Beville v. Boyd

The motion of appellee for rehearing cites, as an authority with which our disposition of this appeal conflicts, the recent case of Willis v. Chowning, 40 S.W. Rep., 395 (90 Tex. 617 [90 Tex. 617]). It was there held (column 2, page 396), that "when the principal debtor in an obligation, to which there are sureties, dies, the payee may look to the sureties as primarily liable to perform the contract, and need not present the claim to the administrator for allowance and payment." Numerous authorities were cited to sustain this proposition.
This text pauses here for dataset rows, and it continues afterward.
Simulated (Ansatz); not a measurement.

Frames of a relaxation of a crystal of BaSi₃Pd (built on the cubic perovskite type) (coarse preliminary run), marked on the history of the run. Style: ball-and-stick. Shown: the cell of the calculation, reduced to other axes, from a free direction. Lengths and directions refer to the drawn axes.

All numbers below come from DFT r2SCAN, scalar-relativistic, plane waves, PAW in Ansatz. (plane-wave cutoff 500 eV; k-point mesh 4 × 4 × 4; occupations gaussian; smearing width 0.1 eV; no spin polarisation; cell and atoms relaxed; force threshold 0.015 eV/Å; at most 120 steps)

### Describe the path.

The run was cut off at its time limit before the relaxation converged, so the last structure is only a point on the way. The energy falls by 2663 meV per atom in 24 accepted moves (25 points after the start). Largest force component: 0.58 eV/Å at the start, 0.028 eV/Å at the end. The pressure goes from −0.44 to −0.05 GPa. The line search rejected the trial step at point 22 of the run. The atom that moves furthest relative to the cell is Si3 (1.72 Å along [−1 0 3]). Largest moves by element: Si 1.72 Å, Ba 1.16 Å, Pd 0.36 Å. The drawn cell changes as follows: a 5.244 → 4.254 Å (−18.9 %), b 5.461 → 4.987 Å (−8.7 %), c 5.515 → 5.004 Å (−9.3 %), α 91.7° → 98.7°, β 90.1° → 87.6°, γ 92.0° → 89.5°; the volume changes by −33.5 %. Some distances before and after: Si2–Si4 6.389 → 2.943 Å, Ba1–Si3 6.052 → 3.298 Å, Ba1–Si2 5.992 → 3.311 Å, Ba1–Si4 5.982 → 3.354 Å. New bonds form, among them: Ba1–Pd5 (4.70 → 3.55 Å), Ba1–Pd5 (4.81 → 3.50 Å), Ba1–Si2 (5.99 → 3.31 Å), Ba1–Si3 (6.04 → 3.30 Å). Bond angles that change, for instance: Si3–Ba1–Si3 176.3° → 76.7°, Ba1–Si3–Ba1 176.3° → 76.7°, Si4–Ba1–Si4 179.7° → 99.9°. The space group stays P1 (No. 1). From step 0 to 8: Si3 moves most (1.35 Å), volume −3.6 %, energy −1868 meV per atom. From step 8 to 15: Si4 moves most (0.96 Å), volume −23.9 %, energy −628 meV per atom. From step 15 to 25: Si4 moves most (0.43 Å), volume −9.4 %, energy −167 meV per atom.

To further strengthen the position taken and dispose of the contention urged, that a surety ought not to be held liable for a debt which the creditor *Page 496 was barred by limitation from collecting from the estate of the principal debtor, the learned judge who wrote the opinion, in the course of the argument, used this language: "Although the debt may be barred, yet judgment may be entered against the surety if he be liable thereon, in cases where suit may be maintained against the surety without joining the principal; and if the surety pay the debt which is at the time barred by limitation as against the principal, but is a valid obligation against the surety, such surety may recover against the principal or against his estate in case of his death. The right of action in favor of the surety arises when he pays the debt, and is not based upon the original debt itself, but upon the implied contract which exists at law between the principal and surety in such cases."

That the right of action in favor of the surety arises when he pays the debt, and not before, and that it arises out of the relation or implied contract between the principal and surety, we freely concede. We do not hold that he must sue upon the original or express contract, but only that he may do so. To quote from our original opinion, "the true principle is to allow the surety the option of suing on the original obligation, as assignee in equity, or on the implied assumpsit. "His cause of action does not arise till he discharges his obligation to the creditor, and it is founded upon the relation of principal and surety created by the original contract; but in order to save him completely harmless, equity steps in and subrogates him to all the rights of the creditor against the principal debtor, assigning to him, so far as may be necessary to make good the implied obligation of the principal debtor to indemnify the surety, the original obligation as well as every mortgage or other security collateral thereto.

To hold that equity will assign to him the collateral, the mere incidents of the original obligation, and not the obligation itself, when to do less would entail a loss upon the surety, seems to us both illogical and inequitable, and so it evidently seemed to the Supreme Court of this State when Justice Wheeler wrote the opinion from which we quoted on the original hearing, the reasoning of which still seems to us unanswerable.

In Willis v. Chowning, then, not only were the authorities cited sufficient to sustain the ruling there made, but also the further and able argument of Justice Brown appears to be complete, without holding that the surety must, but only that hemay, sue upon the implied contract, a proposition which, we think, in no way conflicts with our decision in this case. If, in addition to this remedy, the surety desires to avail himself of the benefits of the original obligation he has only to satisfy the creditor and sue the principal debtor upon it before it is barred by limitation.

The motion also cites Cleveland v. Carr, 40 Southwestern Reporter, 406, from the Court of Civil Appeals for the First District. What was there said (page 409, column 2, and page 410) upon the question at issue here was solely with reference to another trial, and, though supported by other authorities, is undoubtedly in conflict with Carpenter v. Minter, 72 Tex. 370, and that line of cases which doubtless Faires v. Cockrell, *Page 497 88 Tex. 428, was understood to overrule, but which we think, for the reasons given in our original opinion, should still be followed.

The motion is therefore overruled.

Rehearing denied.

Writ of error granted. Judgment of Court of Civil Appeals was reversed and judgment of District Court affirmed by Supreme Court. Boyd v. Beville, 91 Tex. 439.